Heck, for that matter, it’s kind of hard to believe that it’s only been a year since the Dubs traded away Brad Wanamaker. Now please hold me in your thoughts and prayers ... nothing happened to me, I’m just thinking about the Brad Wanamaker era.
Another deadline is fast approaching, with trades being halted for the season on February 10. And the Dubs, as one of the league’s top contenders, will have a lot of eyes focused on them, to see if they can add some extra toppings to an already potent sundae before the postseason rolls around.
Upgrading at the deadline is always a promising sounding thing, unless you’re a bottom-dwelling team like the aforementioned 2019-2020 Warriors, at which point selling off by any means necessary is a sound strategy.
The problem with the Warriors and upgrading is that their 17 players almost all fall into one of the following three categories:
Players that are untouchable
Steph Curry
Draymond Green
Jonathan Kuminga
Jordan Poole
Klay Thompson
Players that the Warriors really, really like, who do not have nearly enough trade value to make the Warriors even think about trading them
Nemanja Bjelica
Andre Iguodala
Kevon Looney
Gary Payton II
Otto Porter Jr.
Andrew Wiggins
James Wiseman
Players that don’t really have any trade value
Chris Chiozza
Damion Lee
Juan Toscano-Anderson
Quinndary Weatherspoon
You can play around with placement if you’d like, as you might not agree with the tiers I put each of those players in. Perhaps Poole and Kuminga are in the second tier, or perhaps Looney and Wiggins and Wiseman are in the first, or maybe Lee and JTA are in the second.

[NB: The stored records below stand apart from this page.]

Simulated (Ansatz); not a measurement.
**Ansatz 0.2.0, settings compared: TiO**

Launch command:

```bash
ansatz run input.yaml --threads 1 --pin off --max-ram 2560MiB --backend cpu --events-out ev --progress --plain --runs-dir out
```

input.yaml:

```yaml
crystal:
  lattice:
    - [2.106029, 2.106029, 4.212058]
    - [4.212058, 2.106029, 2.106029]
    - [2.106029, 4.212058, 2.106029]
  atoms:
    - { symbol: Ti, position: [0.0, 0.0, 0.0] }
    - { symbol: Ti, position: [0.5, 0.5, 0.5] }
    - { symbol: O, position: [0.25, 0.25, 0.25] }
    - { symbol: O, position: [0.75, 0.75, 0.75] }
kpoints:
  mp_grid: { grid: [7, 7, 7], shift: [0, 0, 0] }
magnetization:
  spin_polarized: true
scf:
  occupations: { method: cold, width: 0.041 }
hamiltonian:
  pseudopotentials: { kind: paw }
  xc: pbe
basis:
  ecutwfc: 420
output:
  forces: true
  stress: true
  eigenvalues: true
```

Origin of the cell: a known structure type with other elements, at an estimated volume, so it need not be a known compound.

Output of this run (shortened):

That part doesn’t matter. What matters is that, wherever you choose to place them, 16 of the Warriors 17 players fit into one of those tiers that all but assures they’ll still be wearing a Golden State jersey when February 11 rolls around.
That leaves just one player: Moses Moody.
Moody doesn’t fall into a box titled, Trade this guy STAT!!! Instead, he pops in one labeled, Well dude, we just don’t know.
Do the Dubs view Moody as a part of the future franchise quartet, along with Poole, Kuminga, and Wiseman, and thus have him placed behind velvet ropes? We don’t know.
Does the league see Moody’s lack of playing time (190 total minutes) and unsuccessful shooting numbers (5-for-34 from distance) as an indictment that virtually eliminates his trade value? We don’t know.
Even if we assume that the Warriors are open to trading Moody and that the league values him, it’s hard to find an available impact player who matches Moody’s $3.5 million contract, which would be necessary to make a deal work.
There’s a reason that, when offseason trades were devised, rumored, and debated on, most either involved Wiggins’ contract (to make a trade for a star work), or Looney’s and/or multiple rookie deals (to bump up the total package to a mid-range cost). Want a bench spark plug to lead the second unit when Curry rests? Moody doesn’t get you anywhere near Eric Gordon’s $18.9 million. How about an offensively-talented center to share duties with Looney? Good luck finding the $9.5 million that Montrezl Harrell is owed.
There are smaller names on more modestly-priced deals — Kenrich Williams comes to mind — but the Warriors are already having a hard enough time finding minutes for all their players, and that’s with injuries to Green, Wiseman, and Iguodala. It’s hard to imagine them trading an intriguing, cost-controlled rookie for another player to battle for the ninth or tenth spot on the bench.
The bad news is this means you can expect the Warriors to be fully silent at the trade deadline this year. The good news is that it sure beats what happened the last two years.